Haskell is, of course, the fine young lad who showed up at his former sister in law's house on Wednesday demanding to know where his ex-wife was. When the family members told him they didn't know he did what any American psychopath would do, he shot the seven of them, killing all but one.

The lone survivor, Cassidy Stay, saved herself by playing dead. After her former uncle left, she alerted police and they were able to prevent Haskell from getting to her maternal grandparents, who he planned on killing too.

On the second of this month, Ron Haskell, who previously had been convicted of assaulting his ex-wife, accused his mother of talking to her on the phone. He bound his mom with duct tape and choked her until she passed out. The next day she had a California court issue a violence protective order against her son. In November of last year he was accused of attacking his sister.

Haskell's attorney was quoted as saying he is researching an innocent by reason of insanity plea for his client, based on, "evidence of a troubled history."

Well, you have to plead something don't you? Let's face it, given what happened, there aren't a lot of options available to the defense at this moment.

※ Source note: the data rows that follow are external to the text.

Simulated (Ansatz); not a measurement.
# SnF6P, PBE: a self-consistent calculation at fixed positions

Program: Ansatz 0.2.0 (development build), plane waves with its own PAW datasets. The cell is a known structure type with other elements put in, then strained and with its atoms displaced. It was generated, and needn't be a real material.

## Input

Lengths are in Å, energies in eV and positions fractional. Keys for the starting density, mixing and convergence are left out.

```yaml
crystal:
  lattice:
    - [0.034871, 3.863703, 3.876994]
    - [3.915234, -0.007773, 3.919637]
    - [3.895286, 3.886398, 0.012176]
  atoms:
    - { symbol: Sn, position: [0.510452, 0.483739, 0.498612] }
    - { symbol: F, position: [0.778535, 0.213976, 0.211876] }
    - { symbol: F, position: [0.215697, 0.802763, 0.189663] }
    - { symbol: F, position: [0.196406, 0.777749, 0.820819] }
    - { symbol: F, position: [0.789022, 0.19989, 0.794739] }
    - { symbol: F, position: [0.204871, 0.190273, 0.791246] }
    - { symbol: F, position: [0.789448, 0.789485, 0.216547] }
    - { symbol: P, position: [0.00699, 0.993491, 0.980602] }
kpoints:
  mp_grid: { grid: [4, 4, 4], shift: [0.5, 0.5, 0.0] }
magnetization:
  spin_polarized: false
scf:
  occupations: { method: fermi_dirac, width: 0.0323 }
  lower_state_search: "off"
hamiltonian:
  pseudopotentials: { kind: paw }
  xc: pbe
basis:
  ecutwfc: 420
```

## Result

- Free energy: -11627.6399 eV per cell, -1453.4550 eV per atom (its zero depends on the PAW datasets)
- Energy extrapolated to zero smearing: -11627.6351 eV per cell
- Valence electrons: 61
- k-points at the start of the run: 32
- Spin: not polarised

Usually this is when I'd start railing against the unnatural gun fetish in America. During the rant I would howl about the gruesome reality that this nation is the only place in the entire industrialized world where a crazy fuck like Ron Haskell could possibly get his hands on a weapon--one which is good for only a single purpose--that is to kill another human being.

But it is late Friday afternoon, my argument will do about as much good as Nancy Reagan's "Just Say No" drug policy, and somewhere it's 5pm, so, thankfully, the bar has opened.

Yes, sometimes it's simpy easier to belly up than it is to belly ache.